Merge lp:~abentley/bzr/parse-binary-diff-2.0 into lp:bzr/2.0

Proposed by Aaron Bentley
Status: Merged
Approved by: John A Meinel
Approved revision: no longer in the source branch.
Merged at revision: not available
Proposed branch: lp:~abentley/bzr/parse-binary-diff-2.0
Merge into: lp:bzr/2.0
Diff against target: 82 lines
4 files modified
NEWS (+1/-0)
bzrlib/patches.py (+6/-2)
bzrlib/tests/test_patches.py (+9/-0)
bzrlib/tests/test_patches_data/binary-after-normal.patch (+6/-0)
To merge this branch: bzr merge lp:~abentley/bzr/parse-binary-diff-2.0
Reviewer Review Type Date Requested Status
John A Meinel Approve
Review via email: mp+14421@code.launchpad.net
To post a comment you must log in.
Revision history for this message
Aaron Bentley (abentley) wrote :

-----BEGIN PGP SIGNED MESSAGE-----
Hash: SHA1

Hi all,

My initial fix for binary file sections in patches turns out to be
woefully incomplete, as it only works for binary file sections that
appear at the beginning of the patch. This patch ensures that binary
file sections that appear after normal hunks also work.
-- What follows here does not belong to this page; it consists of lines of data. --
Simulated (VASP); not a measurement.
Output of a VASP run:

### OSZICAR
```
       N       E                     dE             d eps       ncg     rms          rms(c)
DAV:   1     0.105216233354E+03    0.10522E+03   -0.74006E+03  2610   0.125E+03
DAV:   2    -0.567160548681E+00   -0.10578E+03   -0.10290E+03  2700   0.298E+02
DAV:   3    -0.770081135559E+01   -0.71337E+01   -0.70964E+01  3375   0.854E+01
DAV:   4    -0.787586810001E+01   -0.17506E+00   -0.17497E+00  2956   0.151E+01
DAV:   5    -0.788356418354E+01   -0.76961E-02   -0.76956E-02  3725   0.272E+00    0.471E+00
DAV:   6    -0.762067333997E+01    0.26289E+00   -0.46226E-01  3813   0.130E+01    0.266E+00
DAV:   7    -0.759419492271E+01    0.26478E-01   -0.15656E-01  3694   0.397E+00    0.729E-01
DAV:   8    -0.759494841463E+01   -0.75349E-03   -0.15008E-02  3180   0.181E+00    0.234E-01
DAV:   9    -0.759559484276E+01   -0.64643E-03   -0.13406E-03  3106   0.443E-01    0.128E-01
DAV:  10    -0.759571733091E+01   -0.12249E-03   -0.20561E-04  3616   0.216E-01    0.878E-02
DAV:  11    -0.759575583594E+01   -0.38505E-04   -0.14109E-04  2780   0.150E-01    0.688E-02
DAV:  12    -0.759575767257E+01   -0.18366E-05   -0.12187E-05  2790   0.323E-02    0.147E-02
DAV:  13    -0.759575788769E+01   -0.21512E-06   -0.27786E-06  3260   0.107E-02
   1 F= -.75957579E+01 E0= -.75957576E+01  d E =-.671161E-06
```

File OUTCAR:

In order to do this, iter_file_patch must recognize that a "binary files
differ" section indicates the beginning of a new file. The performance
impact should be negligible, since a compiled regex is used.

I am proposing this against 2.0 because it's a relatively uninvasive bugfix.

Aaron
-----BEGIN PGP SIGNATURE-----
Version: GnuPG v1.4.9 (GNU/Linux)
Comment: Using GnuPG with Mozilla - http://enigmail.mozdev.org

iEYEARECAAYFAkrxkHUACgkQ0F+nu1YWqI1zGACghB5mp3zJCml707PHS7kDEF+A
wysAn3iEt/8GrStU8c9tJiaFBst7xUpZ
=qcqP
-----END PGP SIGNATURE-----

Revision history for this message
John A Meinel (jameinel) wrote :

-----BEGIN PGP SIGNED MESSAGE-----
Hash: SHA1

Aaron Bentley wrote:
> Aaron Bentley has proposed merging lp:~abentley/bzr/parse-binary-diff-2.0 into lp:bzr/2.0.
>
> Requested reviews:
> bzr-core (bzr-core)
>
>
> Hi all,
>
> My initial fix for binary file sections in patches turns out to be
> woefully incomplete, as it only works for binary file sections that
> appear at the beginning of the patch. This patch ensures that binary
> file sections that appear after normal hunks also work.
>
> In order to do this, iter_file_patch must recognize that a "binary files
> differ" section indicates the beginning of a new file. The performance
> impact should be negligible, since a compiled regex is used.
>
> I am proposing this against 2.0 because it's a relatively uninvasive bugfix.
>
> Aaron

So the main concern with this is whether you could match that exact line
in the content of a patch. However, I think the diff syntax requires
that each line inside a patch chunk starts with ' ' (single whitespace
character.)

Any line that doesn't is just ignored (I think).

Can you confirm that.

Looking at your 'binary-after-normal.patch' file, I'm not sure it is
actually correct. When I test it here, I get:

- --- baz 2009-10-14 19:49:59 +0000
+++ quxx 2009-10-14 19:51:00 +0000
@@ -1 +1 @@
- -hello
+goodbye

Binary files bar 2009-10-14 19:49:59 +0000 and qux 2009-10-14 19:50:35
+0000 differ

(A single blank line declares the end of the previous section.)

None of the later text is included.